Content Switch/Oracle problem

junior272 · ‎10-04-2006

The user (where ever he is, local or at another facility) clicks on a link on a portal that directs them to VIP of 136.180.3.3.

This VIP is set up to use the 4 application servers.

The CSS then forwards the request to the application server that the user is matched up with via the sticky table, as long as the server is up.

The packets from the CSS have a source address of 136.180.3.3.

The packet arrives at the application server. The application server responds to the user.

Since the source address of the packet going to the application server is 136.180.3.3, (which is on another subnet) that is where the server sends it back to.

Because of that the flow has to go back to the CSS via the router.

The CSS then un-NATs it and responds back to the user.

I have also asked the user to telnet to the dns name associated with the VIP and they are able to successfully do this. (they are able to get a username prompt, since they do not have logins into the server that is as far as they get)

This works fine.

Here is the issue that occurs that we do not get time to troubleshoot.

At certain regular intervals (during heavy user access, that is when a lot of users hit the system to do there time cards Monday mornings and Friday afternoon) when the user clicks on the link that directs them to the VIP, their browser times out.

When this issue happens I am able to identify what server the user is pointed to via the sticky table. It is usually just one server of the 4 servers having an issue. The system admins restart the Apache process on all the servers and things are back to normal. I do NOT do anything to the CSS.

Unfortunately we do not get even a half hour to try to figure out what the problem is. They just want to get production back going and restarting the process does the trick so that is what they do.

At the same time the user is having the above mentioned issue with the link on the portal, they are able to successfully do a telnet to the VIP and it directs them to the same server (via the sticky table). The server will respond to the telnet request with a username prompt. (that is why I do not think it is the CSS that is the issue)

Questions

Is there anything that you can think of that would help shed the light on the problem? I know that will be tough without being able to trouble shoot during the outage.

Is there something in the CSS that might be able to help us?

Is there a way to make the CSS present its IP address (the one that is defined in the circuit command) that is on the same network as the servers instead of the VIP? (so the return traffic does not have to go thru the router). Not sure if it would help.

The problem is not reproducible on command, we have to wait until the system fails then we can not do anything about it.

A copy of the config is attached, please reference the bolded text. Thanks!

cschneid · ‎10-04-2006

Jason,

The problem could be related to a number of things including garbage collection occurring on the CSS or possibly the server just being overwhelmed.

I see that you are using source groups and 'add destination services' and as

you mentioned you are using the 136.180.3.3 address in those groups. However, in most cases the vip address configured under the group doesn't have to same as the vip address in the content rule. In fact, in your scenario it would be better if the vip address in the group was in the same ip subnet as the services configured in the 'add destination' statement.

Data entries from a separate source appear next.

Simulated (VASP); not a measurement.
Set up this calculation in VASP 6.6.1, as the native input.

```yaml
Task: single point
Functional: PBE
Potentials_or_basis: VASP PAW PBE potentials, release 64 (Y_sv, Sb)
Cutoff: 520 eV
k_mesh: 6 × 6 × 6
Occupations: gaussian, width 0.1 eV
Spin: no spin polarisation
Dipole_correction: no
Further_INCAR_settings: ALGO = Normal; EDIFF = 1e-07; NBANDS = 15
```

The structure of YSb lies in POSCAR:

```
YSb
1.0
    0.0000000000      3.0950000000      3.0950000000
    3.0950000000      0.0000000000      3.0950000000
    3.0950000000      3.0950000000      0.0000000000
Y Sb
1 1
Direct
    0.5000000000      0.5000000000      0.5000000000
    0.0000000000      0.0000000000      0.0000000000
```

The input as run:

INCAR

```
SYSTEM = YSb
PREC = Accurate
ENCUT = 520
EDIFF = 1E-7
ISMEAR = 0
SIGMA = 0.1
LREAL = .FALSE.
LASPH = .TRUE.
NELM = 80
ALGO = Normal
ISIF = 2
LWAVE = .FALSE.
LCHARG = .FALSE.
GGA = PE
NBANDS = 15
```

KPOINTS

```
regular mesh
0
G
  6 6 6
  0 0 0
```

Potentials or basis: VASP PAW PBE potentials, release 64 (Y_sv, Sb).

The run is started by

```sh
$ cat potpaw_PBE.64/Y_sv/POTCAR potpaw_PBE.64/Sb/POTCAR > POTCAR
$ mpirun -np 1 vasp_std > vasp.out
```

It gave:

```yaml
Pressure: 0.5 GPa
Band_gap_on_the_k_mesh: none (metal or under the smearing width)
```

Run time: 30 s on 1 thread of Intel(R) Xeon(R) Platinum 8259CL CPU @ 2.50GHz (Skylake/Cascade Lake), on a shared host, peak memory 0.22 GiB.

Because currently you have the vip address configured in the content rule and in the source group Oracle-Apps it's even possible (depending on the volume of the traffic) that you are cycling through the 63000 tcp ports and causing some sort of collision on the server.

Suggestions:

1) Use source group addresses that are in the same subnet as your servers and see if this resolves the issue. This address should *not* be the interface address of the CSS, in fact the CSS will complain if you try to do this. Use an available address in that network (the CSS will reply to ARPs for this address and will own it).

2) If #1 doesn't resolve the issue and the problem consistently happens, setup sniffers on the front and the back of the CSS. You can configure most sniffers to do rolling captures

(in Ethereal/Wireshark it's called a Ring Buffer) and stop the capture once you know the problem occurs. If you are unable to determine via the traces what's happening, open a TAC case and we can help.

-Chip